That said, this is not a pure long-term endorsement. Gerdau approved R$4.7 billion in CAPEX for 2026 and has a new buyback for up to 56.4 million shares. Those facts support a near-term rerating, but rising CAPEX and a potentially softer steel cycle argue for trimming into strength. My recommendation is a tactical buy-and-trim: play the bounce, then re-evaluate when the market prices in 2H 2026 fundamentals.
What Gerdau does and why the market should care
Gerdau is an integrated steel producer operating four segments: Brazil, North America, South Africa, and Special Steels. It supplies rebar, bars, wire rod, structural shapes and stainless products. Steel demand is tightly linked to construction and heavy industry; therefore macro indicators like fixed investment and U.S. construction activity matter. Recent macro noise (jobs data and construction expectations) has lifted sentiment for cyclicals and helped Gerdau trade higher earlier this year.
Key fundamental datapoints
- Market cap: approximately $6.83 billion.
- P/E: 28.73; P/B: 0.72.
- 52-week range: $2.27 - $4.66.
- Dividend yield: 2.86% (ex-dividend 03/12/2026; payable 03/25/2026).
- Q4 2025 adjusted EBITDA: R$2.4 billion (down 13% from 3Q25 but roughly in line with 4Q24).
- 2026 CAPEX approved: R$4.7 billion; new buyback authorization: up to 56.4 million shares; completed 2025 buyback: R$1.0 billion.
Those numbers tell a dual story: operational cash generation supports capital returns (dividend + buybacks), while management is reinvesting materially in 2026. The market often rewards the first and discounts the second until the return on that CAPEX is visible.
Technical and positioning backdrop
- Price is below the 10/20/50-day SMAs (10d: $3.91, 20d: $4.05, 50d: $4.08) and the short-term EMAs (EMA9: $3.83, EMA21: $3.99), suggesting recent momentum is negative.
- RSI at ~28.9 is oversold, which historically precedes tactical bounces in cyclical names.

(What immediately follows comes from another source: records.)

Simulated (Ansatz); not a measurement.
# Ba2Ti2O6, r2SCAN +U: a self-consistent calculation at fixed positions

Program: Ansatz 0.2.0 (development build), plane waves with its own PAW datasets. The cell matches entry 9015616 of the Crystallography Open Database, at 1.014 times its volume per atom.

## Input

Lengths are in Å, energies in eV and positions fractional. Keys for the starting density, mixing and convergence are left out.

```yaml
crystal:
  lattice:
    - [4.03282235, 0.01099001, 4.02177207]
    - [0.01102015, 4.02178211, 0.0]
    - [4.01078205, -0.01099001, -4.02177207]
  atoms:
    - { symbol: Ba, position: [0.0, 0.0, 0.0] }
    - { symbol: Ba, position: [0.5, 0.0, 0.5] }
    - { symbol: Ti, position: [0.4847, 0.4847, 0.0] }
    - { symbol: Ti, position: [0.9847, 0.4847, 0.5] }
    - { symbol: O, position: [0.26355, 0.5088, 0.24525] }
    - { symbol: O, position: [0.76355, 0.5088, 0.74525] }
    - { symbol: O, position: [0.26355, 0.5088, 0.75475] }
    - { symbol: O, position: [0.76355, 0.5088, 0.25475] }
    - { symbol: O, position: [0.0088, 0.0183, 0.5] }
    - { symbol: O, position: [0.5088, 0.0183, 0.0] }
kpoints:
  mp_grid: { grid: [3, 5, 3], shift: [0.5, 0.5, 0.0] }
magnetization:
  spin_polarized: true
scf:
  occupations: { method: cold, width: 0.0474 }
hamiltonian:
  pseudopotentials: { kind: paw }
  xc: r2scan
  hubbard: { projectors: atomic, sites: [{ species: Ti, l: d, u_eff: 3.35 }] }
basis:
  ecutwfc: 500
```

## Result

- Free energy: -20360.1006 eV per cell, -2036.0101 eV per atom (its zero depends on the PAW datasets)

- Short interest has fluctuated but recent short-volume days show active trading; days-to-cover ranges around 1-2 days, indicating liquidity is sufficient to support quick moves higher on fresh buying.
Valuation framing
Gerdau trades at a market cap of $6.83 billion with a P/E near 28.7 and P/B at 0.72. The low P/B signals persistent asset value in the enterprise even as earnings rise and fall with the cycle. P/E looks elevated for a commodity-cyclic name, but that metric is distorted by recent earnings volatility. The stock's current price sits comfortably below the 52-week high of $4.66 and well above the 52-week low of $2.27, implying there's room for a technical move back toward the high if momentum and sentiment align.
Qualitatively, Gerdau's valuation is reasonable for a mid-cycle recovery trade when you factor in the dividend yield (2.86%) and active buybacks. However, it's not a deep-value buy that ignores capital intensity: the R$4.7 billion CAPEX program is meaningful and could pressure free cash flow in mid-2026 if margins compress.
Catalysts to drive the trade
- Near-term catalyst - Dividend and buyback: the ex-dividend on 03/12/2026 and the new buyback authorization are immediate supports for the share price and can attract income-seeking buyers.
- Macro re-acceleration: stronger-than-expected construction activity (domestic Brazil or U.S. rebar demand) would lift steel prices and margins.
- Seasonal/quarterly reporting: any confirmation that 1Q26 pricing and volumes are stable versus Q4 would validate the rebound thesis.
- Liquidity events: large block buying or the start of the new buyback program can create upward price pressure in the short term.
Trade plan (actionable)
Direction: Long. Entry: $3.60. Target: $4.40. Stop: $3.05.
Time horizon: mid term (45 trading days). I expect the trade to unfold within about 45 trading days because the catalysts (dividend ex-date 03/12/2026, the buyback announcement momentum, and any near-term construction macro prints) typically translate into price moves over weeks rather than months. If the trade reaches $4.40, reduce position size or take full profits and reassess; if it hits the stop at $3.05, exit immediately and wait for a new setup.
Position sizing guidance: treat this as a tactical swing — allocate a size consistent with a medium-risk trade (e.g., 2-4% portfolio risk). Use a trailing stop to lock in gains if the price quickly advances above $4.00.
Why this plan makes sense
The entry near $3.60 is close to the current price ($3.56) and cheap enough relative to the 52-week high to offer upside to $4.40, where prior resistance and the 50-day area could cap strength. The $3.05 stop is beneath the recent swing low area and offers a clear invalidation point if selling pressure resumes.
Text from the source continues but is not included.